Friday, February 12, 2010


Chapter 20
Summary:Moses' speech continues:
"When you go out to battle against your enemies and see horses, chariots, and people that outnumber you, do not be afraid of them, for the Lord your God is with you, who brought you out of the land of Egypt. When you go to battle, the priest shall approach and speak to the people, telling them not to be faint of heart, nor be afraid because of the strength of the enemy. For the Lord your God will go with you, to fight against your enemies and to save you from defeat.

"The officers shall address the people, asking if any man has just built a new house and has not yet dedicated it; if there is, he is to go home lest he die in battle and someone else dedicate it. The officer shall also ask if anyone has just planted a vineyard and has not yet tasted it's fruit; if there is, he is to go home, lest he die in battle and someone else eats it. The officer shall then ask if anyone has just become engaged to a woman, but has not yet married her; if there is, he is to go home, lest he die in battle and someone else marries her. The officer shall finally ask if there is anyone who is fearful or afraid; if there is, he is to go home, lest he spreads his fears to others. When the officers have finished speaking with the soldiers, they shall appoint captains of the armies to lead them.

"When you approach a city to fight against, first offer it a peace treaty and if they accept it, then you are to enslave the inhabitants. If they do not accept the treaty, and instead make war against you, you must conquer the city. When the Lord your God delivers the city into your hands, you shall kill every male with the edge of your sword. The women, the young girls, the cattle, and the spoils of the city, you are to keep for yourselves, you shall devour the spoils of your enemies which the Lord your God has given you. These instructions apply only to the cities outside of the promised land, not those within it.

"Of the cities that are contained in the land which the Lord your God has given you as an inheritance, you are not to allow anything to live that breathes, but are to utterly destroy them - namely, the Hittites, the Amorites, the Canaanites, the Perizzites, the Hivites, and the Jebusites; as the Lord your God has commanded you. That these people not teach you their abominations which they have done in the name of their gods, causing you to sin against the Lord your God.

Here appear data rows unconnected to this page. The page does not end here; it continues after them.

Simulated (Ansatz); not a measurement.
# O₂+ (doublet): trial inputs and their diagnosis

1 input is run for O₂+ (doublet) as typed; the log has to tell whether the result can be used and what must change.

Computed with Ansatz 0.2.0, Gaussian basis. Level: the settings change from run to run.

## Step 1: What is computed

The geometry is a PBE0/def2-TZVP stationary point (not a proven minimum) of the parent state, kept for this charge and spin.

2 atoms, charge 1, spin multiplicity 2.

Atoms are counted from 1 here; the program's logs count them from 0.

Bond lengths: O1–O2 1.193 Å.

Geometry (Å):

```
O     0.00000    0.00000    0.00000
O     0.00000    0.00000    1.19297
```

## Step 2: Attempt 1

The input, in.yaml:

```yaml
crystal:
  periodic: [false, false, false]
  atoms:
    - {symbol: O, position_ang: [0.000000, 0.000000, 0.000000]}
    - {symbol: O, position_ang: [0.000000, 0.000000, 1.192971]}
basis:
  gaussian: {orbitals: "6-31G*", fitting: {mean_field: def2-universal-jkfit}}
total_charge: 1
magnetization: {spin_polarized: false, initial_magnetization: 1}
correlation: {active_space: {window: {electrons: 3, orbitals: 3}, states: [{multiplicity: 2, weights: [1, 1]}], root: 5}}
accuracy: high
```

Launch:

"While you are waging war against a city, you are not to destroy any of the fruit trees, nor may you cut them down with an axe. Only the trees that you know do not bear fruit may you destroy and cut down to use its wood for building fortresses against the city that made war with you, until the fighting has subdued."
Thoughts:Moses begins this chapter by stating that even if the Israelites seem outnumbered by the amount of horses, chariots, or enemy soldiers on the battlefield, that they are not to be afraid because God will protect the Israelites. Before going out to battle, a priest will tell them this same thing.

The officers of the armies will then address the troops and ask them if anyone has just built a house that hasn't been "dedicated", planted a vineyard that they haven't eaten from, or become engaged to a woman they have yet to marry, and then allow those applicable to return home to dedicate their homes, tend to their vineyard, or marry their bride to prevent someone else from doing so if they were to die in battle. Moses then says that the officers should then ask if there are any men that are afraid to fight, and if so, that they are to be sent home in order to prevent them from spreading their fears to other soldiers. Upon weeding these people out, the officers are then to appoint captains to lead the remaining troops.

Next Moses explains the proper protocol for conquering cities outside of the "promised land". First, offer them a "peace treaty", and if they accept then enslave them all. If they don't accept becoming enslaved, then they've "declared war" then the Israelites are to kill every male with the edge of their swords. But the women and young girls the soldiers may keep for themselves along with the spoils of the city.

When conquering the cities within the "promised land" however, the women and children must be slaughtered - along with the cattle and anything else that breathes - because those pesky women and children will apparently teach the Israelites all of their abominable customs. I guess the persuasive power of infants and children is too much of a risk to keep them alive as slaves, so the only option is to slaughter them all. At least the Midianites weren't all destroyed, Moses allowed the soldiers to keep all of the girls who were virgins for themselves. No matter how you attempt to spin this, no matter what "context" you believe this should be viewed in, there is simply no way you can justify killing "everything that breathes" - especially when included amongst this are infants and young children - as moral.

Moses ends the chapter by stating that when the Israelites are invading a city, that they are not to destroy any trees that bear fruit. They can build fortresses using trees that do not bear fruit until the fighting is done, but are not to harm any fruit bearing trees.